I'm due in two-three weeks. I'd like breastfeed my son exclusively for at least a month or two (circumstance permitting). My question is: how do I include my husband in breastfeeding? We've talked about naked cuddling while breastfeeding because of oxytocin and skin contact. But I was wondering if there were any other ideas out there. I really want him to be included!
What a great question! Congratulations on your first baby and your decision to try breastfeeding. It's much harder than you think, but don't give up because it is very rewarding. Anyway, some ways your husband can help are:
Before feeding, dad can change the baby and get her undressed. It'll give him some skin time, and some face time. My kids used to light up on the changing table-they loved the one on one time.
While you are feeding, dad can stroke and tickle the baby to keep her awake. Newborns often struggle to stay awake to eat enough. Dad can get you some water, decaf tea, or whatever beverage suits you (because you should get in the habit of drinking fluids at every feeding to keep yourself hydrated and the milk flowing) and a snack to keep your hunger at bay.
When the baby is bigger, he could read, sing, or play an instrument to entertain a fidgety baby who doesn't want to finish a feeding because she's too busy.
After the feeding, you can have dad burp the baby, and if your child is like mine who had bowel movements at every feeding early on, change her again. Once the baby is burped, dad can swaddle her and put her to bed, or, set her up for play time (even newborns will have a few hours of alertness-hopefully it won't be at 2am.) Having dad put the baby to bed is a GREAT habit to get into now if you do end up breastfeeding exclusively because when the baby is older and you are trying to eliminate night feedings, she will already be used to dad doing the soothing.
When you aren't breastfeeding the baby, if your goal is to promote bonding, absolutely have dad and baby do some skin to skin time. Your husband can also wear the baby in a sling or harness while he goes about his day to get even more contact. (I think only slings can be used for newborns; harnesses usually require the baby to have control of her head) And finally, you can encourage dad to bathe the baby. (My husband showered with our babies as soon as their cord fell off. It was their special time together. All my kids loved being held in the warm water, until they got too big and squirmy, and we switched to baths, which my husband is still in charge of.)

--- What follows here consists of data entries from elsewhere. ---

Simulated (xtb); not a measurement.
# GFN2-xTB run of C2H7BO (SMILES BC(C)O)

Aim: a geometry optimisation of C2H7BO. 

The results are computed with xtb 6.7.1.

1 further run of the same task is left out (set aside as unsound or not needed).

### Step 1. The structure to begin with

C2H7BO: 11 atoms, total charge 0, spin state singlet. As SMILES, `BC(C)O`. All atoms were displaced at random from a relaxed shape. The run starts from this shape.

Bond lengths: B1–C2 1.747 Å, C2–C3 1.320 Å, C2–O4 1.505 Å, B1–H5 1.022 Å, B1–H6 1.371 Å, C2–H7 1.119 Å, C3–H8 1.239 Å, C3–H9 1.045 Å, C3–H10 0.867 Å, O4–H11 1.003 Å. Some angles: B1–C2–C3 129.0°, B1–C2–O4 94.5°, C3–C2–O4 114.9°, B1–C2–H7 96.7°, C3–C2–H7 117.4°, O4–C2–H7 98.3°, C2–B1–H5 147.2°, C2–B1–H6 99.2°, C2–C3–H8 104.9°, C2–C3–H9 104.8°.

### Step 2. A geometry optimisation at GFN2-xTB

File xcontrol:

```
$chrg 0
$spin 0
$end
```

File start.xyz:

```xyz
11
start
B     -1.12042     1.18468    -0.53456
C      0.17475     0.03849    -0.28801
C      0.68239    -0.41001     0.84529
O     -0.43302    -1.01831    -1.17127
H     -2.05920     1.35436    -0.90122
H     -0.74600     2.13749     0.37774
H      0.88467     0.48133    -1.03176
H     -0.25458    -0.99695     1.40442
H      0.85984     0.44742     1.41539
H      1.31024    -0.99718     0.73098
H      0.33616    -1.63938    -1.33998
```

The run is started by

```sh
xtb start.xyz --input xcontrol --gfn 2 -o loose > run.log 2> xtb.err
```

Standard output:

My final bit of advice for how to involve dad in breastfeeding, which might be the most important, is to have your husband support YOU. Breastfeeding a newborn is very demanding, both physically and emotionally so it's important to have your husband there for you, encouraging you, taking care of you when you are too worn out to do it yourself.
Pumping is a great way to get the father (or non-lactating parent) involved with the breast feeding process.
Pumping provides most of the same convenience benefits that using formula provides:
- It allows the other parent to actively participate in feeding
- It allows the other parent to take care of the infant during sleeping hours, so that the lactating parent can get some much-needed rest
- It allows for feeding the infant during times when it's inconvenient to breastfeed (for instance, during traveling where you may not want to be in the cramped car/busy gas station/airplane when you stop to feed)
- It allows you to have more control over the feeding schedule by having bottles available even if the nursing parent isn't
Pumping isn't without drawbacks. For one, you have to acquire a pump and then all the bottle and storage accessories. It can add a significant initial cost that doesn't exist with solely breastfeeding. Another downside is that some women have a harder time producing as much milk from pumping as they do from nursing. These drawbacks can be mitigated by your choices such as purchasing more economical items, pumping more or less often as needed
The act of feeding a young infant can be a very positive bonding experience for both parents. Pumping allows for the other parent to be directly involved in providing sustenance to a cherished little one.
Yes, I intentionally wrote this answer (and some of my others) to also apply to for non-traditional family units.